How Urban Designers Perform: An International Perspective On Actual Practice



Since its formal education introduced as a degree under the same title in the States in the early-1960s, urban design has made a serious progress to be recognised as an autonomous research and applied field in many countries. Yet, despite its relatively well-established convention in theory and practice per se, it is rather difficult to claim the existence of an effective integrity between research and practice in urban design. In a certain view, the contemporary theory shows an inadequate interest to the actual practice of urban design, its intrinsic codes of conduct and (implicit) practical knowledge. The paper, in this regard, is an attempt to provide a general view on the main aspects of urban design thinking in professional domain through different cultural contexts.

With a comparative research involving fifteen practitioners from the three countries, the UK, the Netherlands and Turkey, not only the material conditions in which the practitioners operate, but also the underlying cognition they pursue during the design processes is discussed. To that end, a series of design aspects are specified and argued as the basic factors, which would particularly characterise urban design within the wider (practical) context comprising the other design disciplines.

In this context, following a general description of the common profile of the design teams -mainly in terms of size and inner (professional) composition-, external factors constituting the professional domain of the designers are defined with regards to the stakeholders, commissioners and the formal constraints involved. Setting out the general view on the design teams and the environments, the paper subsequently concentrates on the basic means and conceptions as the internal factors characterising design thinking in the practice of urbanism. Eventually, the analytical review is ended with a section questioning the common ways of describing definitive design schemes, which largely influence the quality of (external) communication processes in design.

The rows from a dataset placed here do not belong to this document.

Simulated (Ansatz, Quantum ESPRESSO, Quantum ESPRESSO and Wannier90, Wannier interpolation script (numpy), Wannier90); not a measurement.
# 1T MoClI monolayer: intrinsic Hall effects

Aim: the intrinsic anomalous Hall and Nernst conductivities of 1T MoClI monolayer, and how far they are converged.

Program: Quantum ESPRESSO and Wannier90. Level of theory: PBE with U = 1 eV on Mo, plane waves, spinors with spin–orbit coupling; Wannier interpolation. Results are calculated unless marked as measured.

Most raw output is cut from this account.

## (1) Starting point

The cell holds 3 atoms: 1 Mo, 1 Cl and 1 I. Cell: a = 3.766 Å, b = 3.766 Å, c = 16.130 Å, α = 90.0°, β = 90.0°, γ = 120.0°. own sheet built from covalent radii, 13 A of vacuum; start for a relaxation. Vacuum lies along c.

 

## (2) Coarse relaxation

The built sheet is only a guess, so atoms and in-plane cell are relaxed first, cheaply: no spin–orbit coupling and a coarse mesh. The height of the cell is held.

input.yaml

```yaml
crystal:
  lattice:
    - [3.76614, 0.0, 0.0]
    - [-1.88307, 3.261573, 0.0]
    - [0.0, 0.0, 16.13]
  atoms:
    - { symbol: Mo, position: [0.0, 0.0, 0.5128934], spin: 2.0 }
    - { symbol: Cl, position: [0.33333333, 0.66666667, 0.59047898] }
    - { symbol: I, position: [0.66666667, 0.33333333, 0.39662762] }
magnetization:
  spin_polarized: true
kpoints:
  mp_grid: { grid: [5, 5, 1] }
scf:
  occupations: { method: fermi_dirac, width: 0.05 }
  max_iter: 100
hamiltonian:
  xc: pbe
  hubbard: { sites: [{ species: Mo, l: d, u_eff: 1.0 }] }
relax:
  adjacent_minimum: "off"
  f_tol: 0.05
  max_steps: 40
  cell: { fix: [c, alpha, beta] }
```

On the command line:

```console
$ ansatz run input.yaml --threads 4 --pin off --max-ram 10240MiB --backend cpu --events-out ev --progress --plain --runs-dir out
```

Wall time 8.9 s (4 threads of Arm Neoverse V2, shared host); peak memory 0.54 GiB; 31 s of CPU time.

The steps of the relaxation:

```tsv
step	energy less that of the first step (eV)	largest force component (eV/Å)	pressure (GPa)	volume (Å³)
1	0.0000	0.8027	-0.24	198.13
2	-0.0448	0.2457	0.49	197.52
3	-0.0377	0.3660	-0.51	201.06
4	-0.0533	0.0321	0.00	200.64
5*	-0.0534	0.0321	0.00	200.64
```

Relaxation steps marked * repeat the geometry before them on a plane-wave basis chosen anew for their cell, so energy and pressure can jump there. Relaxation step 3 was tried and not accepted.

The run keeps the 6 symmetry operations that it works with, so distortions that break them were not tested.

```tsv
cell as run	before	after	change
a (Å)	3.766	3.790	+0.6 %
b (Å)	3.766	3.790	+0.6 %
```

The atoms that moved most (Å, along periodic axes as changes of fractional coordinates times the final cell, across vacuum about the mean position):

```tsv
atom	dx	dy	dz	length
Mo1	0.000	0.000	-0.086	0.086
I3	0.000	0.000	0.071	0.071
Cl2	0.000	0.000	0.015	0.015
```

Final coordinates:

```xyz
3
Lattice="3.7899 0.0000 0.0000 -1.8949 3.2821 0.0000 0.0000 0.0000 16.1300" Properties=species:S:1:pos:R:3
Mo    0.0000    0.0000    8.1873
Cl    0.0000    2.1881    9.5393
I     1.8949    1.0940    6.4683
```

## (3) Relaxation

In the light of the findings given in the review, the paper basically argues that there are a series of common aspects in the performance of urban designers (i.e. a clear reliance on existing typologies, a specific interpretation of analysis in design), which specialise the field as a distinct creative act within its broader professional domain. Then synchronously, the revealed points of distinction within the actual practice (i.e. the scope of conception in design thinking, diversity of tools in the control and description of design form) are argued as the fundamental factors diversifying urban design practice through different countries that expose specific design cultures in general.

By the paper, the author consequently addresses the material conditions of the profession as the objective factors influencing the individual performance of designers while delineating the underlying specificities in (urban) design cognition revealed on this real basis. By doing that, the overall framework of urban design (thinking) process is also aimed to provide a common basis for further studies to elaborate each specified aspects through more focused analyses.



Keywords: urban design practice, design thinking, design aspects in urbanism and design environment.